Matt Waldman said:
Dancing Bear said:
Matt,I would say that you put together a fine essay concerning Steve McNair the football player, and for that I commend and thank you!In using McNair to inspire either Liam or Rowan to achieve their goals and aspirations, I think that you must not omit the obvious nicks in McNair's armor. IMHO they need to be told that the character of a person is not defined solely by how they perform a handful of times in the spotlight, but by how they live each hour of each day.My
Thank you and I agree completely. I also think McNair is an unfortunate (but fine) example of showing how people are flawed but you can still admire them for the good things they did. There are limits that I believe are reasonable to stay within. That F-1 guy Eccelstone (sp?) obviously didn't understand this when he talked about Hitler this weekend in the media. Certainly John Wayne Gacy might have had some redeeming qualities - not that I'd want to find out - however, I wouldn't use him or other obvious people who have done sick, horrible things as examples.However, personal relationships are difficult and private matters and as devastating as infidelity can be for a family, it doesn't take away from the pain of seeing a father or husband pass. It further complicates the matter for sure and I am very empathetic to McNair's family for what they are going through and the media onslaught that will continue because the details will be made very public. I would see this as a constructive lesson about the impact of infidelity on a family and the pain McNair unintentionally put his wife and sons through as a result of this. At the same time, I would not want to leave my children with the thought that he was a bad man. He was a human being and human beings are capable of great things but they also can make big mistakes that hurt others greatly. I expect his kids will be very angry with him at some point and it will be hard to express considering that they are mourning him, too. Horrible, horrible fate for McNair and his family.

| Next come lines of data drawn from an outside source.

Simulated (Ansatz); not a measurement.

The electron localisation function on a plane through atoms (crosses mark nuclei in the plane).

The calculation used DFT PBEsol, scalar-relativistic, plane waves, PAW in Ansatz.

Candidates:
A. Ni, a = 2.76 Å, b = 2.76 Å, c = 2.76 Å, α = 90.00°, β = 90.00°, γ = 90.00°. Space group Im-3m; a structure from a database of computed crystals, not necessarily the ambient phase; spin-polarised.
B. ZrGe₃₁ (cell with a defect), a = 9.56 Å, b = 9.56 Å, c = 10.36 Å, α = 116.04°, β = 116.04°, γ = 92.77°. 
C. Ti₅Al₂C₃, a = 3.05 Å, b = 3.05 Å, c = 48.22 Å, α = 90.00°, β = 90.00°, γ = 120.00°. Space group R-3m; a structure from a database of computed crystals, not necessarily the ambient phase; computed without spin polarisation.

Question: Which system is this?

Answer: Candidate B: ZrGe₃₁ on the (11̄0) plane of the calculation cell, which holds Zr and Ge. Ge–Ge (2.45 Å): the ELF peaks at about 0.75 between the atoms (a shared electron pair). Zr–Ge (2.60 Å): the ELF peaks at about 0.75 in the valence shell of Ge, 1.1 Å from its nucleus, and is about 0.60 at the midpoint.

It is interesting that we think he had a "***** in his armour", but maybe he didn't. This may sound strange to many, but my parents almost divorced about 8 years ago...I was married at the time, still am, but it was based on another woman. My father took the high road explaining to a devasted me that he was wrong, but I could tell something else was there. Over the years I have come to find out that he and my mom were about to split when I was a very young child, but decided to stay together strictly for me...stupid, at the time I thought...but it was their decision. It only became an issue when my mom realized the "other woman" wanted my dad to leave my mom and that is when it hit the fan...not when he was with her, which I found out later had been going on for years (a kind of agreement between the two). As a married man with three kids seven and under, I can see how these types of relationships/understandings spawn. His wife may not have been into a "physical relationship" anymore and instead of high-tailing it, maybe there was an agreement between Steve and his wife that he could do what he wants on the sly as long as he remains a good provider, and good father to his boys. Pure speculation, but you never know. There are two sides to every story and Mechelle McNair, although going through a lot, will eventually have to answer the question whether she knew about this...and she has been pretty mum about the whole subject thus far (as have friends and family). To his credit, Peter King ended his interview on Sirius this morning with Eddie George asking the question whether he or Mechell knew about this relationship between the two deceased. You could tell he hated doing it, but again, asked a questions that will eventually be asked (if not already in private). Eddie deflected well, did not commit and it died pretty quickly. My guess is that this has been discussed "internally", but may not be ready for a public announcement (if ever).Again, we jump to conclusions so quickly (I did too), but after some good introspections, realized that he may not have done anything wrong.